Starting with King William, there were then Tenants-In-Chief (Lords and Church institutions) whose right to the land came directly from the king. The tenants-in-chief then sublet to other nobles, who kept some of the land for their own benefit (the land called Demesne), and the rest was sublet to the general population for various rents (in money, goods, or services for example for farming the demesne, or providing fighting men). Estates were called manors, and the manors did not correspond with parishes - there could be several manors that includes parts of the parish of Carlton.

The first part of each record lists who owned the land in 1086, but the last section also states who owned it before the Norman invasion 20 years earlier.

From it we can get some idea of what Carlton was like between 1066 and 1086.


  • A hide was an amount of land for taxation purposes. It wasn't a fixed area, but 120 acres can be used as a rough guideline.
  • A plough was a team of 8 oxen and a plough - and the area they could farm (between 48-120 acres).
  • Only adult males were recorded.
  • A Freeman did not owe allegiance to any lord.

The whole of the Domesday book is available online, with a page on Carlton.

Here are the Carlton specific sections reproduced, with translations.

Land of Count Eustace


In RADFIELD Hundred William of Warenne holds 2 hides and 7.5 acres in CARLTON. Walter of Grand-court holds from him. Land for 4 ploughs. In lordship 3;

1.5 villagers with 3 smallholders have 1 plough.
3 slaves; meadow for 2 oxen; woodland, 12 pigs.

The value is and always was £4

Toki, King Edward's thane, held this manor.

Note: this refers to King Edward as being the previous rightful owner, this is because King William did not recognise Harold as King.

In the same village the Abbot of Cluny holds 4 hides and 2 acres from William. Land for 7 ploughs. In lordship 3;

4 villagers with 14 smallholders have 3 ploughs.
3 slaves; woodland, 100 pigs.

The value is and always was £8.

Earl Algar held this land.

Land of Count Alan


In CARLTON Wymarc holds 1 virgate of land from the Count. A Freeman held it; he found cartage.

Wymarc also holds 1.5 hides from the Count. Land for 3 ploughs. In lordship 2;

3 villagers with 3 smallholders have 1 plough.
3 slaves; meadow for 2 oxen; woodland, 10 pigs.

The value is and was £3.

Young Godwin held this lad under Edeva; he could not withdraw.

Land of Hardwin of Scales



In Carlton 2 men-at-arms hold 0.5 hide less three acres from Hardwin. Land for 0.5 plough; it is there. The value is and always was 10s.
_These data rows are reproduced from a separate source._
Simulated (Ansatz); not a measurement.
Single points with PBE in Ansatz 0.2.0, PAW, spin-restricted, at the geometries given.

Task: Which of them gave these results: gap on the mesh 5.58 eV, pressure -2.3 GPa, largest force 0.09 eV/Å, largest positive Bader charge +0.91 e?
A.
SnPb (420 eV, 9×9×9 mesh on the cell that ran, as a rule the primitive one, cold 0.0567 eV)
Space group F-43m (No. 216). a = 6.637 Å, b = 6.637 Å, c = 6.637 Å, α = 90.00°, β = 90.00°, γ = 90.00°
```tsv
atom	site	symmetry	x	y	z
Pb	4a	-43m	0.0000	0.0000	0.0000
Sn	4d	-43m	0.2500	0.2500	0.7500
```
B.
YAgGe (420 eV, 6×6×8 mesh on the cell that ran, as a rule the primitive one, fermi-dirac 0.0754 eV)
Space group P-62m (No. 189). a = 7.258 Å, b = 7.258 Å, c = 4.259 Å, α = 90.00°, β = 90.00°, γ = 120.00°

2 Freemen held 38 acres of this land under Harold and found 1 escort for the Sheriff; a third held 8 acres from Earl Algar and found cartage, but he could not withdraw.

Land of Countess Judith



In CARLTON the Countess holds 3 hides. Land for 8 ploughs. In lordship 1.5 hides; 2 ploughs there;

12 villagers with 2 smallholders have 6 ploughs.
2 slaves; meadow, 2 acres; woodland, 12 pigs.

The value is and always was £6.

Earl Harold held this land.
3 Freemen hold 4.5 acres of the same land from the Countess; they held it themselves before 1066 and found escort. A man of Earl Algar's held 2 acres and found escort.

Note: Countess Judith was a niece of King William, hence a Norman.